”This drought emergency is over, but the next drought could be around the corner,” California Governer Jerry Brown said in a statement; ”Conservation must remain a way of life” California Governor Jerry Brown declared Friday the official end of the state’s drought that lasted more than five years.
Despite lifting the drought emergency in all but four counties, the governor kept in place water reporting requirements, as well as bans on practices like watering during or following rainfall and hosing off sidewalks.
”This drought emergency is over, but the next drought could be around the corner,” Brown said in a statement. ”Conservation must remain a way of life.”
In the counties of Fresno, Kings, Tulare and Tuolumne, emergency drinking water programs will stay in place.

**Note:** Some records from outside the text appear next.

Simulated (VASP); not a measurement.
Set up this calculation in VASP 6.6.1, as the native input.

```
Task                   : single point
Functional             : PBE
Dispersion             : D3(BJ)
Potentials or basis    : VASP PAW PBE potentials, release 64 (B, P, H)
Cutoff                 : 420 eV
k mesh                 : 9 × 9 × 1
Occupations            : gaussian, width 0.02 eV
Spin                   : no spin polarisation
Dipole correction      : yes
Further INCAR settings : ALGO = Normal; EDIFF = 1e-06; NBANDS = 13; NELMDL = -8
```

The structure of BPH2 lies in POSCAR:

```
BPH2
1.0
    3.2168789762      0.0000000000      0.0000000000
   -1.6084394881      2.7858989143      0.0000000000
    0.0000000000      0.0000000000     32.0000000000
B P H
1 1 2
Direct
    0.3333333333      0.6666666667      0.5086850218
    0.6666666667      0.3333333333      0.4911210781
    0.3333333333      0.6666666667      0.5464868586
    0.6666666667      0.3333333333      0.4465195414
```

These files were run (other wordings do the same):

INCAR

In recent years, thousands of people in those areas—particularly in poor or Latino communities—saw their wells dry up and found themselves without running water. They instead relied entirely on deliveries of bottled water or on tanks for drinking and domestic use.
Heavy winter rains did not manage to completely replenish diminished resources.
”The drought reduced farm production in some regions, killed an estimated 100 million trees, harmed wildlife and disrupted drinking water supplies for many rural communities,” Brown’s statement read.
”The consequences of millions of dead trees and the diminished groundwater basins will continue to challenge areas of the state for years.”